On Nov 24, 2004, at 8:24 PM, Brion Vibber wrote:
On Nov 24, 2004, at 8:02 PM, Rich Holton wrote:
The site 2BuyGood.com/InfoPedia (http://www.2buygood.com/wiki/) is grabbing live content from the English Wikipedia, but gives no link
[snip]
While we work on GFDL issues, could a developer block the live content grabs?
Done.
I should note that not only were they forwarding every request to our servers, stripping off all navigation links and identification text, and stuffing it full of advertising and JavaScript popups, but their requests to the web server used false referrer and user-agent fields to hide their tracks. Here are a couple of hits:
66.152.98.14 - - [25/Nov/2004:04:14:19 +0000] "GET http://www.wikipedia.org/wiki/ HTTP/1.1" 301 564 "en.wikipedia.org" "Mozilla/4.0 (compatible; MSIE 5.01; Windows 98; DigExt)"
66.152.98.18 - - [25/Nov/2004:04:14:50 +0000] "GET http://www.wikipedia.org/wiki/Wikipedia:Community_Portal HTTP/1.1" 301 616 "en.wikipedia.org" "Mozilla/4.0 (compatible; MSIE 5.01; Windows 98; DigExt)"
Instead of using their own site as a referer URL, their digger is using our hostname ("en.wikipedia.org"). That's not even a valid referrer, since it should be a URL! And, they're falsely claiming to be Internet Explorer so it looks like the hits are coming from some human browser.
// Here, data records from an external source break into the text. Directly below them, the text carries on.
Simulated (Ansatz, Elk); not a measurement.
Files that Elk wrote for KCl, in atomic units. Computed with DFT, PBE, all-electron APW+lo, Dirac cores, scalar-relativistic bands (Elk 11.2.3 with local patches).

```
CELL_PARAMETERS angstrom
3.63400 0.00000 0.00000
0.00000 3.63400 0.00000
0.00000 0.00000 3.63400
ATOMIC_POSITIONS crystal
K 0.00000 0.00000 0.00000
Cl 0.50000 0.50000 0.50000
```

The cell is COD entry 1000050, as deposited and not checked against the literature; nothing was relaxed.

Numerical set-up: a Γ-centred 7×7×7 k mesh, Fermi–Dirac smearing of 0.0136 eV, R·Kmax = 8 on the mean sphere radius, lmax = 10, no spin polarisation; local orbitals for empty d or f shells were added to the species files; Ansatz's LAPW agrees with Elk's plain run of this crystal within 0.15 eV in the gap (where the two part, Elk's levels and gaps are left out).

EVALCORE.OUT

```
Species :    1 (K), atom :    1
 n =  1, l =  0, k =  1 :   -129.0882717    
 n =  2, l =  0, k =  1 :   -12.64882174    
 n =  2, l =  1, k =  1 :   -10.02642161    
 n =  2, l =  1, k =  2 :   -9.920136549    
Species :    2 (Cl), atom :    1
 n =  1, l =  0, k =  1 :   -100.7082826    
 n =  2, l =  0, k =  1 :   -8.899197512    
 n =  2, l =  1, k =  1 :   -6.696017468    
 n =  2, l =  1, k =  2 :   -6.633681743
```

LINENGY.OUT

2buygood.com's front-end address resolves to 66.152.98.201; the hits to our servers come from several IPs on the same /24 network; I've noticed from .12 through .20 in the log extracts I saw. I've blocked the whole subnet at our squid servers, so they're receiving 403 (permission denied) errors.
-- brion vibber (brion @ pobox.com)